Having just finished reading a biography of William Wilberforce and a collections of speeches by Martin Luther King, Jr., I’m struck by how they both avoided the Curse of Knowledge.
The Curse of Knowledge is the tendency for leaders to think that having a great idea is enough. Leaders cursed by knowledge think that the communication part of that idea will come naturally. They don’t see the difficultly of getting a thought out of their own heads and into the heads of others.
As Chip and Dan Heath argue in their book, Made to Stick: Why Some Ideas Survive and 0thers Die, the great cruelty of the Curse of Knowledge is this:
The better we get at generating great ideas new insights and novel solutions—in our field of expertise, the more unnatural it becomes for us to communicate those ideas clearly.

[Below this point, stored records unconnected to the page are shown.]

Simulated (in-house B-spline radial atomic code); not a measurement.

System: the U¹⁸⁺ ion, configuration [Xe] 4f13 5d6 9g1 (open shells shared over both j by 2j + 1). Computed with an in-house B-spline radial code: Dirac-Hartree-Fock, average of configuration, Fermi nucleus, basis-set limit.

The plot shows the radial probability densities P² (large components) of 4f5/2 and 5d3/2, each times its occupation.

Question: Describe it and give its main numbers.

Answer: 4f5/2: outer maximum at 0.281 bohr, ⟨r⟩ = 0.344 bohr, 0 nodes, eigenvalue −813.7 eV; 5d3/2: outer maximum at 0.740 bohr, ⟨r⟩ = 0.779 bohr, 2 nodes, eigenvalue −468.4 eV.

Successful leaders of movements overcome this natural tendency to encode vision, values, and strategy in language that is sweeping, high-level, and abstract. They consciously think about the “communication part” — choosing language that works in the streets and is at a level that everyone can reach. A movement leader’s language is storied and concrete.
I’d want to comment on how Wilberforce and King overcame the Curse of Knowledge in the next post or two.
But first, I’ve found the following explanation helpful. I reproduced the experiment during a recent training session with some key leaders and teachers. It worked like a charm. You might find the exercise helpful as well as you develop movement leaders.
The Curse of Knowledge is best illustrated by a psychology experiment conducted in 1990 by a Ph.D. candidate named Elizabeth Newton. She designed a simple game in which she assigned her subjects to one of two roles: tappers or listeners.1 Tappers received a list of 25 well-known songs, such as Happy Birthday to You and The Star-Spangled Banner.Each tapper was asked to pick a song and tap out the rhythm to a listener (by knocking on a table). The listener’s job was to guess the song based on the rhythm being tapped.
The listener’s job in this game is quite difficult. During the course of the experiment, 120 songs were tapped out. Listeners guessed only 3 songs correctly out of 120, a success ratio of 2.5%.
But here’s what made the result worthy of a dissertation in psychology.
Before the listeners guessed the name of the song, the tappers were asked to make a prediction: What’s the probability that the listeners will guess the right song? The tappers predicted that the probability was 50%. The tappers communicated successfully 1 time in 40, but they thought they were communicating successfully 1 time in 2.
Why?
When a tapper taps, she is hearing the song in her head. It is impossible for the tappers to avoid hearing the tune playing along to their taps. Meanwhile, the listeners can’t hear that tune all they can hear are a bunch of disconnected taps. In the experiment, tappers are flabbergasted at how hard the listeners seem to be working to pick up the tune. Isn’t the song obvious? The tappers’ expressions, when a listener guesses Happy Birthday to You for The Star-Spangled Banner, are priceless. How could you be so stupid?
It’s hard to be a tapper. The problem is that tappers have been given knowledge (the song title) that makes it impossible for them to imagine what it is like to lack that knowledge. When they are tapping, they can’t imagine what it is like for the listeners to hear isolated taps rather than a song.
This is the Curse of Knowledge.
Once we know something, we find it hard to imagine what it was like not to know it. Our knowledge has cursed us. And it becomes difficult for us to share our knowledge with others, because we can’t readily re-create the state of mind of our listeners.